To give you a feel for what’s possible, the examples below aren’t real client signatures (so privacy is protected), but they show the level of detail and accuracy a skilled tattoo artist can capture. From scrawled, hurried signatures to careful, looping ones, all of them can be lifted faithfully onto your skin. Take a clear, well-lit photo of your loved one’s actual signature, send it through, and we can talk you through how to take it to your local artist.
If you’d like to see more about how the ashes-infused ink sits inside lettering and fine-line work, our process page goes into the detail.
Tree Of Life Memorial Tattoo Designs
The tree of life is one of the most quietly powerful symbols you can choose for a memorial tattoo. Roots, trunk, branches, leaves, all connecting downwards and upwards, holding the family together across generations. For people who’ve lost a parent, a grandparent, a partner or a child, it carries a meaning that words can struggle to reach.
The tree of life works in lots of forms. A small, simple line drawing on the wrist. A larger centrepiece across the back or shoulder, with names of loved ones woven into the roots or the branches. A circular Celtic-style design framed in ink, traditional, timeless, and deeply meaningful. Some clients add birds in the branches, a single leaf in their loved one’s favourite colour, or a date carved into the trunk.
Done in our commemorative tattoo ink, every leaf and every line holds a part of the person you’ve lost, woven through the very thing that represents life continuing.

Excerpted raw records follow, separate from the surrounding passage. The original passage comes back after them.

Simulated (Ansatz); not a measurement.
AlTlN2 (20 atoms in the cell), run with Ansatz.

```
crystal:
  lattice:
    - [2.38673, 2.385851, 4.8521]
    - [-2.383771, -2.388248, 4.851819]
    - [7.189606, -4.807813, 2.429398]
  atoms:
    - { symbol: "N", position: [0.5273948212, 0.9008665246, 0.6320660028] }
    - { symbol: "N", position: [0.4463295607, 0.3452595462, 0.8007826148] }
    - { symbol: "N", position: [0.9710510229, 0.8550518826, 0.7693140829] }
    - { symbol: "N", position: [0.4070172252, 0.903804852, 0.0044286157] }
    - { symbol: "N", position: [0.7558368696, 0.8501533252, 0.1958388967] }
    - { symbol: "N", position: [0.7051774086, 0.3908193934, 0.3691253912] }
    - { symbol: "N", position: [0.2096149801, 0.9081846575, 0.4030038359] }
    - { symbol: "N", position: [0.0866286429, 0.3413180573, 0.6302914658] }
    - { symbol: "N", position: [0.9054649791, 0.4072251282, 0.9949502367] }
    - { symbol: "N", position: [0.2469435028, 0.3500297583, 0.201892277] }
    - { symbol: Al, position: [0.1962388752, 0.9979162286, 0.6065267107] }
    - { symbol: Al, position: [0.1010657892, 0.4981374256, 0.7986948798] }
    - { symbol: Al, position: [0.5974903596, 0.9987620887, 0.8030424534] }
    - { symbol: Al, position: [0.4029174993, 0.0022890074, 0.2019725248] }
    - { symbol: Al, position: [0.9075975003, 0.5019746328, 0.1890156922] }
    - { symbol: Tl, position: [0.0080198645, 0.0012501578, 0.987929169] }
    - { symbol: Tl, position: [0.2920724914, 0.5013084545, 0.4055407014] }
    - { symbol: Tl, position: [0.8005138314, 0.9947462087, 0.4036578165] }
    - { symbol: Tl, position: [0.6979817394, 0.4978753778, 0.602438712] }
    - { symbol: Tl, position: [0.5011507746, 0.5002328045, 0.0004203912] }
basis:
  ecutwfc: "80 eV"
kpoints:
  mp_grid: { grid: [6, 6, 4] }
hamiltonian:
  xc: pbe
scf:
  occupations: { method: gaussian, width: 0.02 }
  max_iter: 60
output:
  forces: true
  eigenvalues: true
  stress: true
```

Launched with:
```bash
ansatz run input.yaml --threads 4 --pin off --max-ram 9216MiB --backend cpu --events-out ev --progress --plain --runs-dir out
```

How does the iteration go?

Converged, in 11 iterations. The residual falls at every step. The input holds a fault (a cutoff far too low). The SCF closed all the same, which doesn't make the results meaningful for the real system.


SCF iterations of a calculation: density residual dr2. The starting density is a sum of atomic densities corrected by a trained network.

Infinity Sign Memorial Tattoo Designs
An infinity sign is small in size and huge in meaning. The loop that goes on forever, which is exactly what love does after someone is gone. For people who want a memorial tattoo that’s quiet, subtle and discreet, the infinity is hard to beat. It sits beautifully on the wrist, the inside of the forearm, behind the ear, on the collarbone or on a finger.
The simple version on its own is striking. But the infinity also pairs effortlessly with other elements. A name woven into the loop. A small heart joining the two curves. A date written underneath. The word “forever,” “always,” or a short personal phrase running through it. A small flower at the centre. A paw print tucked into one side.
Whether you want it left simple or built into something more layered, an infinity sign in our ink carries your loved one inside a symbol that says everything in a single line.
Bringing It Together
Whatever you choose, the design above is only half of the tattoo. The other half is what’s in the ink. With our ashes-infused Cremation Ink ®, your loved one is woven through every line and shade of the finished piece, not just represented by it.
Our colour range is full-spectrum, so you’re not boxed in to black and grey. Whatever your design calls for, the ink is there to match. When you feel ready, you can order your inks here. We’ll send out a kit, walk you through it, and look after the rest.

Memorial tattoo Facts
Can I use these designs free of charge?
Yes. Every design on this page is free to right-click, save and take to your tattoo artist as a starting point or as direct inspiration. None of them are copyrighted by Cremation Ink ®. Most people use the gallery as a reference, then have their artist customise the design to fit their loved one’s personality and story.
What’s the most popular memorial tattoo design?
A heart with a name or date is the most-asked-for memorial tattoo, followed by roses, angel wings and pet paw prints. The most meaningful ones, though, tend to be the personal, non-traditional designs that only mean something to the wearer. A signature, a handwritten note, a small object that brings the person straight back. Trust your own instinct over the popular options.
Can I have my loved one’s signature tattooed on me?
Yes, and it’s one of the most personal memorial tattoos there is. Lift their signature from an old birthday card, Christmas note, credit card, letter or photograph, and a skilled tattoo artist can replicate it line for line. The example signatures in our gallery are demos to protect privacy. Your loved one’s real signature will be lifted onto your skin exactly as they wrote it, in Cremation Ink ® ashes-infused ink, so the line on your skin is theirs in two ways at once.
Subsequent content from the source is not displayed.